Regardless the PGVT+ metric was developed well after the the 1994 and 1995 drafts with some of the contributing data generated after 1995 and by the players drafted in 1994 and 1995.
Apparently I should have used an example from a different season. I picked St. Louis because he's the most obvious example. Build the calculations on any season-set of data, and you'll get pretty similar results. You won't get one set telling you St. Louis is one of the very best players available, and another set telling you there are 520 players better than him.
Another straw man Iain. you don't need to watch every game, you just need to watch a decent sample against top level opponents. One of us is missing the point, its not me.
What is a "decent" sample? Is if the sample you want to gain a "decent" understanding of the player?
If you're interested in every single player, in several different leagues and want to compare their performances during the same or different seasons you really need to watch a lot of hockey.
Precisely. What do you do if you need to know about players in different leagues, or different continents even?
Or you could watch the player you are interested in evaluating with your own two eyes in some game situations
I'm interested in evaluating
every player. How do I do that, and avoid gaining only a superficial understanding, or even a mistaken understanding because they few games I watch happen to be among the player's worst of the season?
EDIT: Using both would be preferable. The stats available and what you can get from them give only a rough picture of what happened. Only watching games isn't nearly a perfect way either since most people are really bad at estimating rates at which specific events occur.
Exactly. Use both. I'd never claim that numbers are all you need. But I was responding instead to a claim that eyes are all you need.
EDIT: I wrote up a huge response but decided to not incinerate the board due to how infuriated this post made me.

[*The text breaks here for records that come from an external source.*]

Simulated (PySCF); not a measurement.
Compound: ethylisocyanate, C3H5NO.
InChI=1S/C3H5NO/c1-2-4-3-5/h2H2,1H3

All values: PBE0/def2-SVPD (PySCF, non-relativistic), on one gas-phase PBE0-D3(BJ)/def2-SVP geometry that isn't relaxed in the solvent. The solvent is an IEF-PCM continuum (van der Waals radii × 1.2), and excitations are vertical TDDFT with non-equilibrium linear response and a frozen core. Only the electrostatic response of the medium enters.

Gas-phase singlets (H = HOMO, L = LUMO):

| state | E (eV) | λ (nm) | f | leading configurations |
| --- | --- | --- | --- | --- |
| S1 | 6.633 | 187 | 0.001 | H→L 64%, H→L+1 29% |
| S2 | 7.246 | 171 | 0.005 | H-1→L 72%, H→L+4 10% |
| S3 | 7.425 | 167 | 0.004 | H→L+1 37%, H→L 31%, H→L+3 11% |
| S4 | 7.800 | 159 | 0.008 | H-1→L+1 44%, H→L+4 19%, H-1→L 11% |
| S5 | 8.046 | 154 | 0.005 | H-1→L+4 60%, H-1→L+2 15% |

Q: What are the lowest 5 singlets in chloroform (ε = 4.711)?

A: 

How so? The scientific method doesn't absolutely require experimentation, I don't think, but it is generally seen as an important part. I mean, this isn't a philosophy of science messageboard here, it's about hockey.
Scouting is scientific method, testing hypotheses with repeatable experiments.
No, it's not. A repeatable experiment is something that someone else can repeat at a later time in another place to duplicate your results. In the lab you isolate what you're trying to study, in an effort to exclude outside factors as much as possible. There is no excluding outside factors in a hockey game.